Agrawal, S.C. (J) Agrawal, S.C. (J) Jeevan Reddy, B.P. (J)

CITATION: 1994 SCC (4) 686

ACT:

HEAD NOTE:

ORDER

1. This appeal is preferred against the judgment and order of the Government of India in a revision petition filed under Section 36 of the Central Excises and Salt Act, as it stood at the relevant time. The dispute pertains to classification of, what are known as 'off-the-road tyres'.

'Off-the-road tyres', according to the appellant, means those tyres which are used for equipment not used on the roads but for other special duties. The vehicles for which these tyres are used are referred to as dumpers, coal- haulers, bulldozers, earth-moving equipment, draglines, excavators etc. The duty on tyres was provided by Tariff Item 16 of the First Schedule to the Act, as it then stood.

Tariff Item 16 read as follows:

336 "TYRES - 'Tyres' means a pneumatic tyre in the manufacture of which rubber is used, and includes the inner tube and the outer cover of such a tyre.

(1) Tyres for motor vehicles.

(2) For cycles (other than motor cycles) (a) tyres (b) tubes (3) All other tyres."

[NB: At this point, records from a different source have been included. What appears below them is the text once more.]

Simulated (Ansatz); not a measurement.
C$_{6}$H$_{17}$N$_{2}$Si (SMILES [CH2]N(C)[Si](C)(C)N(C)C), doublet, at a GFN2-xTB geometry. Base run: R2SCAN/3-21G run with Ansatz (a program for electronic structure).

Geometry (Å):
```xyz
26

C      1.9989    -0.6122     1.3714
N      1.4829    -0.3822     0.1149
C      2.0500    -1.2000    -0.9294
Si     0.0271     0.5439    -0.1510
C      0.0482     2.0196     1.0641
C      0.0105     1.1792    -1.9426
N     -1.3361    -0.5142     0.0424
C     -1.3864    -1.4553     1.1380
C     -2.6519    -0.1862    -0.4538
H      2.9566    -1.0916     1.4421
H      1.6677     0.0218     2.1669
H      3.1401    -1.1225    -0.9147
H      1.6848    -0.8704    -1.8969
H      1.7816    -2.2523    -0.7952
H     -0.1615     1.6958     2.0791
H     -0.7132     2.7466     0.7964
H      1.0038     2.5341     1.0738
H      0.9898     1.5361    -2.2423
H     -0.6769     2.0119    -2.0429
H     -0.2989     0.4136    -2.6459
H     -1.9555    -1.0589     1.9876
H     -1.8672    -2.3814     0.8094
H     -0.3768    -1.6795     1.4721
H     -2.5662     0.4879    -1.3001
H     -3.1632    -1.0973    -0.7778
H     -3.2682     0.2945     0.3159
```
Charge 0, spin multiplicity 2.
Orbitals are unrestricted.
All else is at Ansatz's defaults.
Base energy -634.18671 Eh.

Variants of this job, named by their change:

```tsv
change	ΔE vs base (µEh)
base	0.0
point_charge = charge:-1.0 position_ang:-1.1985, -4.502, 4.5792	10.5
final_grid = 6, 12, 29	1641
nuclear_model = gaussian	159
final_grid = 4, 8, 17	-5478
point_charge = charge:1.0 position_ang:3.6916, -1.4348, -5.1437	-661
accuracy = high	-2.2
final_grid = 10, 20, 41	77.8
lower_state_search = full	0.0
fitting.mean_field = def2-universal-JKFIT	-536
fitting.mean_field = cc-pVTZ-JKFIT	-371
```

2. Pneumatic tyre means a tyre in the manufacture of which rubber is used. It also means a tyre in which air is compressed. It includes the inner tube as well as the cover of such a tyre. Tariff Item 16 had three sub-items.

According to the appellant, the tyres for 'off-the-road vehicles' fall under sub-item (3), whereas according to the Revenue it falls under sub-item (1). The question, therefore, arises whether 'off-the-road vehicles' can be called 'motor vehicles'. If they can be called motor vehicles, tyres meant for them would fall under sub-item (1); if not, the tyres meant for them would fall under sub- item (3). There is no definition of 'motor vehicles' in the Act or the Rules. However, Tariff Item 34 deals with levy of excise duty on motor vehicles. The Government of India has in its order relied upon the definition of motor vehicles, contained in Tariff Item 34, for ascertaining the meaning of the expression 'motor vehicles' in Tariff Item 16. Tariff Item 34 reads as follows:

"34 MOTOR VEHICLES - 'Motor Vehicles' means all mechanically propelled vehicles adapted for use upon roads, and includes a chassis and a trailer; but does not include a vehicle running upon fixed rails

(1) Auto-cycles, motor cycles, scooters, autorickshaws and any other three-wheeled motor vehicles.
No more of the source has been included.